Pizza Hut, Papa John’s launch ‘widgets’ in bid to boost online ordering with targeted offers

As restaurant chains continue their never-ending battle to send marketing messages more effectively to targeted consumers and make it easier for them to buy products, online “widgets” are emerging as the next weapon of choice.

Pizza Hut and Papa John’s Pizza have both introduced widgets, which are computer applications with simple graphical interfaces, such as those that allow consumers to order online without using chains’ websites.

It’s all about speed and convenience, and marketers are slowly turning to widgets to deliver that. A survey by online research company eMarketer found that U.S. companies will spend $40 million this year to create, promote and distribute widgets, up from $15 million in 2007. Widgets are used by 69 million adults and 15 million teens who use social networks, the company said.

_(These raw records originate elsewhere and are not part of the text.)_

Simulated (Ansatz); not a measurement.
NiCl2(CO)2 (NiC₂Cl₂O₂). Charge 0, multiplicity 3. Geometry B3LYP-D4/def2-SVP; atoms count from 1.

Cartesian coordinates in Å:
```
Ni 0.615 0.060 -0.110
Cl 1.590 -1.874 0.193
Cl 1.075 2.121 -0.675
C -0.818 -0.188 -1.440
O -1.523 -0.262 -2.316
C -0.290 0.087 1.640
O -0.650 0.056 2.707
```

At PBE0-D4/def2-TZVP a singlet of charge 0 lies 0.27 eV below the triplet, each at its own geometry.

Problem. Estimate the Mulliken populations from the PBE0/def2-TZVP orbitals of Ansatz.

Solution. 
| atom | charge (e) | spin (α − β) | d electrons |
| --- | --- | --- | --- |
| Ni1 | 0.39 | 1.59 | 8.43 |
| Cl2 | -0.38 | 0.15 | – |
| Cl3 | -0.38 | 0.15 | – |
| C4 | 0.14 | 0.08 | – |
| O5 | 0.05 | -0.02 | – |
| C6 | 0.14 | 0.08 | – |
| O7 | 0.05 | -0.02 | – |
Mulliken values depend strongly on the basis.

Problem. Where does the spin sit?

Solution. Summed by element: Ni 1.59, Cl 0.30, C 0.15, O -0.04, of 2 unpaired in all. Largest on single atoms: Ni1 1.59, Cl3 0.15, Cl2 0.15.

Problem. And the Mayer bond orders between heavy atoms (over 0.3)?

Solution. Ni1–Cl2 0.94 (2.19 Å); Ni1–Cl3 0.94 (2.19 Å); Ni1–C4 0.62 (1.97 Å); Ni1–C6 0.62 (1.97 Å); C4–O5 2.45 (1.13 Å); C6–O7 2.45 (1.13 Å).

Pizza Hut and Papa John’s are pioneering the use of widgets to snag more consumers with one-click ordering and instant notification of localized deals. Pizza Hut’s widget is called “Pizza Hut Shortcut.” Consumers register online and view a demonstration, then download the application.

Within three weeks of launching the widget, “tens of thousands” of consumers had downloaded it, said Bernard Acoca, director of digital marketing. A “what’s new” tab gives regular updates on new products, and in a few weeks a new feature will sound an audible alert about the latest coupons that consumers can download to the widget, he said.

“Our consumers are always asking for easier and faster ways to order,” Acoca said.

Pizza Hut, a division of Louisville, Ky.-based Yum! Brands Inc. with more than 6,200 U.S. units, first introduced online ordering in 1994 and made it available nationally last year. The chain’s “Pizza Playlist” allows online customers to create and store up to four favorite orders.

The biggest online orderers are younger consumers, who’ve grown up with new technology, but older consumers also want to order online, and “we’re trying to accommodate that with the Shortcut,” Acoca said.

Widgets are a versatile marketing tool, said Jim Kargman, president of Chicago-based QuikOrder Inc., which developed the Pizza Hut Shortcut. “We can create a complete environment experience for [consumers],” he said. “With a widget, we can take them where we want to take them, with their cooperation.”

Papa John’s “myPapa” is a set of widgets that stream exclusive product discounts, personalized favorite pizzas and incentives to consumers’ computer desktops. The widgets also can be embedded on customers’ social-network pages, blogs and start pages. Customers who use the widget receive as many as 12 custom discounts and product offers a day that are restaurant-specific. MyPapa users also can access features not available through the chain’s usual online and e-mail channels. The chain is “absolutely confident” myPapa will generate incremental orders, said Bob Ford, director of online marketing for the Louisville, Ky.-based system of nearly 3,000 U.S. units.

However, “there’s a large percentage of people who wouldn’t think of ordering online,” Ford conceded. “If we can expose them to the widget, we can be top of mind.”

Since Pizza Hut went national with online ordering, Acoca said, “our online business has grown sixfold, and it’s not unrealistic to anticipate that half of our business will come from online in five years time.”

Ford predicted that online ordering “will one day be the majority ordering process.”

Widgets also can keep consumers from knowing about rival chains’ better offers, said Kathy Sharpe of Sharpe Partners, a New York digital marketing and media firm. Because orders are made directly through the widget, users are less likely to surf the Web and find a better bargain, she said. Chains also can analyze widget use to target more enticing deals specifically to locales with weaker sales, Sharpe added.